Sunday, November 15, 2020

The Murder Business

The Murder Business by Peter C. Herring is an obscure thriller from 1976 with a premise so intriguing that I decided to track down a copy and read it. It's basically a what-if  story: what if James Bond, due to psycho-sexual pathology and a tough childhood, turned to the "dark side" and become an assassin working for a SPECTRE-like cabal headquartered in the USA instead of Her Majesty's Secret Service?

The dark side Bond in question is a handsome, dark-haired professional killer named Michael, who, like Bond, lives in a London flat, jets around the world on dangerous missions for a powerful cabal, is a smooth, stone-cold operative with a way with killing men and loving ladies alike. The cabal in question here is not MI6, but The Board--a circle of ten very powerful men who are said to secretly run the USA, and by extension, the world. The Board was apparently responsible for the assassinations of the Kennedy brothers in the 1960s, as the latter were threatening to expose and reign in their shadowy power. The Board has toned down their assassinations in the 1970s, but are still targeting politicians who threaten them with exposure--often dispatching their best operative, Michael, to do the wetwork.

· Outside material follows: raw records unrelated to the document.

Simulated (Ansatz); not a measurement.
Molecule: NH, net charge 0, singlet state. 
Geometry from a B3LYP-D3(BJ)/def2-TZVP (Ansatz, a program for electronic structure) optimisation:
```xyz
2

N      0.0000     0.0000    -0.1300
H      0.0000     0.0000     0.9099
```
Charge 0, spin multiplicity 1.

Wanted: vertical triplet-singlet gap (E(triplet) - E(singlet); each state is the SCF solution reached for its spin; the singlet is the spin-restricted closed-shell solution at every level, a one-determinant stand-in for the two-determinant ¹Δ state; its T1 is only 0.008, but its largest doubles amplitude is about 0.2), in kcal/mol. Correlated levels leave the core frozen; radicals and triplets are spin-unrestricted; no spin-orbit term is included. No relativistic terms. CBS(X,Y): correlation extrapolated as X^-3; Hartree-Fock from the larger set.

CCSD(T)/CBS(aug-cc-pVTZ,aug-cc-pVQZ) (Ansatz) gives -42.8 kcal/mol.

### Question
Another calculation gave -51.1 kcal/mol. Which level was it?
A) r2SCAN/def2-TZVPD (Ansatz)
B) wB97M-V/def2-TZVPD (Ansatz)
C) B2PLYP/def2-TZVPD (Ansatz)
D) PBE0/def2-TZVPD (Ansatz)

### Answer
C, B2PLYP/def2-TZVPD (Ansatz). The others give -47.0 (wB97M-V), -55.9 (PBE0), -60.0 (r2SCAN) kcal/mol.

The novel begins with Michael doing what he does best: sneaking up on a troublesome VIP and efficiently executing him with his trusty knife. Then we get to go inside the Board's meetings as they plot more killings to ensure their continued world domination, followed by Michael doing another job--this one rather kinky, as it involves sex, killing and Michael's rather orgasmic reaction to both. We also get to meet Jenny, Michael's beautiful girlfriend who is the first person in the world that the stone-cold killing machine has ever had feelings for.

The story takes a sudden turn when the Board discovers a plot to destroy them by a rival organization seeking to unseat them as the world's top Illuminati. Michael, with Jenny in tow, takes a vacation to the south of France to get away from the heat but soon finds himself hunted by unknown assassins. Who is trying to kill him and why? What should Michael do about Jenny, now that she knows he is involved in the murder business? The tale gets darker and more violent as more assassins show up, people are killed in gruesome ways, the Board is hit hard and the stress of it all causes a mental breakdown of not only Jenny but the normally Terminator-like Michael.

Despite the promising set-up, I'm afraid Peter Herring is no Ian Fleming. The writing is often clumsy and over-written; there's a lot of irrelevant detail about what Michael ate, the color of the sky, etc., the characters are rather cliched, and the story lacks the flair that made Fleming's Bond a worldwide phenomenon. This reads like a men's adventure novel that is trying to be more literary than it needs to be, or than the author is capable of. Which is too bad, because Michael had the potential to be for the spy genre somewhat like what Parker was for the crime genre: a psychopathic protagonist who shows us what life can be like on the dark side, if you throw off the yoke of governments, laws and morals and become a freelance Shadow operative dedicated purely to the ruthless execution of your craft. But to achieve that status, Herring would have had to be a better writer; he simply doesn't bring the writing chops or technical details that Donald Westlake did to the Parker series. Nevertheless, if you are intrigued by the premise and fascinated by dark side spy, crime and assassin fiction (what I call "shadow-fiction"), you may find The Murder Business worth your time.